Jordan Peterson’s latest message to his followers is a masterclass in rhetorical sleight of hand.
Peterson delivered a keynote address at last week’s ARC conference in Sydney, which was also broadcast on Sky News Australia. His speech repeatedly invokes terms like “voluntary” and “responsibility” while praising free enterprise and individual initiative.
Yet beneath this liberal vernacular lies a vision that should trouble anyone committed to liberalism, including those attending the ARC conference.
Like many critics of liberalism before him, Peterson appears to see individual freedom primarily as a problem to be solved rather than a value to be protected.
Take his central claim. Our salvation, he tells us, lies not in individual liberty but in discovering our place within what he calls “harmony.” This harmony subordinates individual identity to a hierarchical structure. It runs from family through community to state, all under some undefined “transcendent unity.”
While this might sound appealing to those yearning for order and meaning, it invokes a form of social engineering that places collective goals above individual freedom. His hierarchy offers a solution but at the cost of the very freedom that enables genuine human flourishing.
Indeed, Peterson dismisses what he calls “fractionated individual liberalism” as a failed experiment leading to “nihilism.”
But this characterisation fundamentally misunderstands classical liberalism. The liberal tradition does not atomise individuals - it creates the framework for voluntary association through property rights, the rule of law and limited government.
This mischaracterisation of liberalism is not merely academic. It allows Peterson to present a false choice between atomised individualism and his prescribed hierarchical order. This false dichotomy ignores liberalism’s rich tradition of voluntary community-building and social cooperation.
Peterson’s vision becomes more concerning when he discusses responsibility. He emphasises that responsibility must be “voluntary.” Yet he simultaneously insists there is “nothing better to do than to adopt the path of maximal responsibility.” This path, he declares, is “proper.”
Thus, Peterson presents this course not as one path among many but as the universal solution to life’s challenges. In doing so, he transforms classical liberalism’s emphasis on personal responsibility. What should be freely chosen becomes an obligation to conform to his prescribed social order. One might reasonably ask: how voluntary is a choice when we are told no legitimate alternatives exist?

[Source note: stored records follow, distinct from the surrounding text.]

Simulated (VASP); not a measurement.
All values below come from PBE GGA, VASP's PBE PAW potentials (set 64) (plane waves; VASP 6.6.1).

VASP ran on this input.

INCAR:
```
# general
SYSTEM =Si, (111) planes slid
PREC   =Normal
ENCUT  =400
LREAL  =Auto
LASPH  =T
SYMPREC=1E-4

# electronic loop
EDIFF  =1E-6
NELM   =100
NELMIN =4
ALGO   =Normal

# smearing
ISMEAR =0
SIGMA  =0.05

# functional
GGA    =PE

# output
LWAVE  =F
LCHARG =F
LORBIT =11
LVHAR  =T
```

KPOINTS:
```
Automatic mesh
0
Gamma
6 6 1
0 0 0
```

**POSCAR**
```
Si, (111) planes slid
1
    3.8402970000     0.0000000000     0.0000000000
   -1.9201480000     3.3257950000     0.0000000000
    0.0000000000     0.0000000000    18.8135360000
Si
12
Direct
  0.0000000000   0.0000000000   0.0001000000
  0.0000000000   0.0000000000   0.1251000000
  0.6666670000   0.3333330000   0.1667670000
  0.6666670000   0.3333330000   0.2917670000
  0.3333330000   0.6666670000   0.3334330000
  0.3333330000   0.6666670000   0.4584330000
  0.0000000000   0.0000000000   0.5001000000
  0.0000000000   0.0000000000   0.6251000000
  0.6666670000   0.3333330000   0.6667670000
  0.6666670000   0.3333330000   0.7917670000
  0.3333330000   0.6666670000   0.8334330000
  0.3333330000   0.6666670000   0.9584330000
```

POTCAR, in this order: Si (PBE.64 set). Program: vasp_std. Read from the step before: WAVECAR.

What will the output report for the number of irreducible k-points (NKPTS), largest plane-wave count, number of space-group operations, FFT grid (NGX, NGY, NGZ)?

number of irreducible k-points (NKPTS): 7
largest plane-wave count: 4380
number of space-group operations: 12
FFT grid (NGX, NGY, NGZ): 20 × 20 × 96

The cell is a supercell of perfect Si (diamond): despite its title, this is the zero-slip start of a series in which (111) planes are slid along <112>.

Most troubling is Peterson’s conception of society. He argues that “people who attempt to find their redeeming identity in their own fragmented individuality will fail” and insists that we find our purpose only through “sacrifice of narrow self-interests” to family, community and ultimately the state. This amounts to a direct assault on individual autonomy - the cornerstone of classical liberalism.
When Peterson proclaims that “there’s nothing naive about that, there’s nothing jingoistic, there’s nothing propagandistic,” we must ask why he feels the need for such assurance. The reason is clear enough. His vision of individuals finding meaning only through submission to a hierarchical social order is precisely what classical liberals have long resisted.
Peterson declares, “We’re not built for comfort and pleasure. We’re built for adventure.” But pay attention to his definition of adventure. He is not talking about individuals freely choosing their own paths. Instead, “adventure” means subordinating individual choices to what he calls “heroic, romantic invention” in service of collective goals. It is a clever rhetorical move that makes submission to collective authority sound exciting rather than restrictive. This reframing of submission as adventure provides the emotional fuel for Peterson’s broader attack on individual autonomy.
Peterson’s praise for free enterprise also sits uneasily with his broader vision. He rightly celebrates the role of markets in creating prosperity. Yet his hierarchical framework suggests something different. According to Peterson, economic freedom, like other individual liberties, should ultimately serve collective goals determined by his preferred social order.
None of this is to deny Peterson’s insights about personal responsibility. Nor the importance of meaning in human life. His message clearly resonates with many people seeking purpose in an increasingly rootless world.
But his solution - a vision of hierarchical order justified through a blend of evolutionary claims, religious imagery, and appeals to transcendent meaning - raises more questions than it answers. It risks replacing liberal principles of individual rights and voluntary cooperation with a prescription for collective control cloaked in spiritual language.
Classical liberals should engage seriously with Peterson’s critique of modern atomisation and meaninglessness. These are real challenges. But the solution lies in reinvigorating liberal principles of individual rights, voluntary association and limited government - not in Peterson’s vision of hierarchical integration under “transcendent unity.”
The enduring success of liberal democracy depends on maintaining the delicate balance between individual liberty and social cohesion. Peterson’s rhetoric may be seductive, but his “better story” threatens to upset this balance in favour of collective authority cloaked in the language of voluntarism.
As history shows - whether in the Soviet Union, East Germany, Korea, or elsewhere - subordinating individual liberty to collective entities, however well-intentioned, leads not to adventure but to stagnation. The twentieth century provides ample evidence of the human cost when individual rights are sacrificed to collective visions, no matter how noble their stated aims.
Classical liberals would do better to tell their own story: one of prosperity and human flourishing through genuine voluntary cooperation and the protection of individual rights.